Alice Jarcho is known as the second woman to own a seat on the New York Stock Exchange. As a vice-president at Oppenheimer and Company, Jarcho became the first woman to serve as a full-time floor broker on the exchange.
Key Takeaways
- Alice Jarcho served as a vice-president at Oppenheimer and Company.
- She was the first woman to hold the position of full-time floor broker at the New York Stock Exchange.
- Jarcho was the second woman to own a seat on the NYSE.
Early Life and Education
Alice Jarcho was born in 1946 in New York and attended Queens College, where she studied ballet and nursing. In 1965, Jarcho began her career as a receptionist for the brokerage firm, Hirsch & Co.
Becoming a Trader
Alice Jarcho pursued positions in the brokerage industry and was hired as an order clerk at Oppenheimer & Co., in the arbitrage department. She moved to Shearson Hayden Stone Inc. as an institutional trader and then to BernsteinMacaulay as head of its trading desk.
Jarcho joined the Loews Corporation in 1972 as a securities trader, working directly for Laurence A. Tisch, chairman of the diversified company. “Working for a man like Larry Tisch was an incredible life and business experience,” she said, “he gave me a tremendous amount of opportunity and let me run my department.”
In 1976, Jarcho was hired as a vice-president by Oppenheimer & Company and became one of five full-time floor brokers at the NYSE.
Seat on the NYSE
Oppenheimer & Company sponsored Alice Jarcho's seat, on the NYSE with its $60,000 payment in 1976. The first woman on the exchange, Muriel Siebert, was forced to sponsor herself in 1967 for $445,000, which she did in part through a loan.

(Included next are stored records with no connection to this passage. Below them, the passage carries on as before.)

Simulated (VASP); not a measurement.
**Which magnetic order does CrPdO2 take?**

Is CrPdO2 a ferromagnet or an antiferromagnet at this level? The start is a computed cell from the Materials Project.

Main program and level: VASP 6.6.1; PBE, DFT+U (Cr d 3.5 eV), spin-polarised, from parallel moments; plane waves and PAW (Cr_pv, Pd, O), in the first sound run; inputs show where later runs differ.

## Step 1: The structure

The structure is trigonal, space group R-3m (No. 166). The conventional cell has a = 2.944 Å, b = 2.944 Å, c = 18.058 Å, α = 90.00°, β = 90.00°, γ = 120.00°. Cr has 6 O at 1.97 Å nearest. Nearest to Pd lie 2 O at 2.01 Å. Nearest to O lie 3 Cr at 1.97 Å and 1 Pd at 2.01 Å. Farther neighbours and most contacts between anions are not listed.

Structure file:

Considered groundbreaking, Jarcho would work as a floor broker until 1980 and become famous as the first woman to be a full-time floor broker at the Big Board. Women had held only minor roles at the exchange in the past. In 1943, Helen Hanzelin became the first woman to work on the New York Stock Exchange trading floor as a telephone clerk for Merrill, Lynch, Pearce, Fenner & Beane and during World War II, many women held only these basic positions.
Jarcho later revealed that she faced constant sexual harassment from her male colleagues at the exchange, a situation Muriel Siebert reported as well. A turning point occurred in 1996 when twenty-six female Smith Barney employees filed a class-action lawsuit against the firm for their mistreatment, which included sexual harassment and exclusion of women from higher-level positions. The suit grew to include 2,000 women and resulted in a $150 million payout.
The New York Stock Exchange traces its origins to 24 men who, in 1792, gathered beneath a buttonwood tree to agree to trade securities exclusively with each other. A woman could not trade on the floor of the NYSE until the late 1960s.After Jarcho’s breakthrough in 1976 as the first female full-time floor broker, it would take forty-two years before a woman was named president of the NYSE. Stacey Cunningham, who rose from intern to chief operating officer, assumed the role in September 2018.
Floor trading is becoming obsolete as most trades are executed electronically. Today, the NYSE is now owned by the Atlanta-based Intercontinental Exchange.
What Was Alice Jarcho's First Trade on the Floor of the NYSE?
Alice Jarcho's first trade was for 10,000 shares of Franklin Mint. She recounted, “I just took a few steps, slipped on a piece of paper, and fell right on my bottom. I guess I gave a couple of hundred people a good laugh. But I picked myself up and finished the execution.”
Who Influenced Alice Jarcho?
Jane R. Larkin, a leading woman at Hirsch & Company, and Laurence A. Tisch at Loews Corporation were instrumental in Jarcho's career.
What Type of Harassment Did Alice Jarcho Experience?
During Jarcho's time on the floor, the atmosphere at the NYSE was raucous and rife with practical jokes. She once stated, “There was relentless harassment... there were constant references to my body. It never ended.”
The Bottom Line
Alice Jarcho is considered a trailblazer for women at the New York Stock Exchange as the second woman to hold a seat and the first woman to work full-time on the floor as a trader.